Warren Wiersbe, pastor and author of the popular ‘Be’ expositional Bible commentaries, has died aged 89.
The theologian, who authored more than 150 books, passed away on the evening of 2 May.
Wiersbe was also pastor of Calvary Baptist Church in Kentucky from 1961 to 1971 and served with the Moody Bible Institute in its radio ministry and memorial church.
Born on 16 May 1929, the third child of Fred and Gladys Anna, Wiersbe became a Christian aged 15, at a Youth for Christ (YFC) rally, under the ministry of a 26-year-old Billy Graham.
A few years later, the then president of YFC Torrey Johnson told Wiersbe: “Young man, find the one thing you do that God blesses, and stick with it!”

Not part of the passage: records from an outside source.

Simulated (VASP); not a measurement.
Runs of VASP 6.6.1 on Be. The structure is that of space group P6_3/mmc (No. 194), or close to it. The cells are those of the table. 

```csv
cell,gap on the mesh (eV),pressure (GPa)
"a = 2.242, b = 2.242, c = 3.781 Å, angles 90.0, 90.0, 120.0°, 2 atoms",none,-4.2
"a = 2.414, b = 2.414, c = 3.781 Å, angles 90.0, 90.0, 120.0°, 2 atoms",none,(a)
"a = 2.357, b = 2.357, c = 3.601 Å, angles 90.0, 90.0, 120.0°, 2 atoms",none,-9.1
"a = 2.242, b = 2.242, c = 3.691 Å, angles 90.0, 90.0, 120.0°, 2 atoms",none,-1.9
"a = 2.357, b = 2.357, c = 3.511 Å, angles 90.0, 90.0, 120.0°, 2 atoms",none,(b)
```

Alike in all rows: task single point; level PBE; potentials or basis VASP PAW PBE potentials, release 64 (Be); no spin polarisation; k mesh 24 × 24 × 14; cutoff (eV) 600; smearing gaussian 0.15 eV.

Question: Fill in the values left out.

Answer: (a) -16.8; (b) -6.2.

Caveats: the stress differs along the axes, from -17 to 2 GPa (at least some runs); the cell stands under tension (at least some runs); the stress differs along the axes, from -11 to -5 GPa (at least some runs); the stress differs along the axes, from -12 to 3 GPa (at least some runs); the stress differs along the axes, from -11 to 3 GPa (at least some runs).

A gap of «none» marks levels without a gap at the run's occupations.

Wiersbe later wrote: “I had developed an insatiable appetite for the Word of God, and I wanted to study and understand the Bible more than anything else in all the world.”
He ministered for almost 70 years, offering practical theology counsel, serving as Chairman for the Slavic Gospel Association and teaching at seminaries and universities.
Wiersbe loved books (he had a personal collection of over 10,000), and he loved studying Scripture, so much so that his wife allegedly once said: “We are looking for a library with a house attached.”
Phil Johnson, Executive Director of radio and online ministry ‘Grace to You’, said: “The backbone of my library today consists of books he introduced me to. He sparked my interest in Lloyd-Jones, the Puritans, and preaching”.
Wiersbe’s grandson Dan Jacobsen said: “He stuck to expounding Scriptures, practically helping people move closer to the destination of Christlikeness.”
“’There’s not a passage in the Bible I haven’t first looked up what Wiersbe has said on the topic’, most pastors tell me. In multiple languages, his words have helped many handle God’s Word with some sense of accuracy and fidelity.”
In a final interview in January 2018, Wiersbe said: “When you learn the joy and the privilege of Bible study, you don’t have to be paid to do it. You don’t have to be pushed at doing it, and scolded. No, no, no. It’s a privilege. It’s a marvellous, glorious privilege.”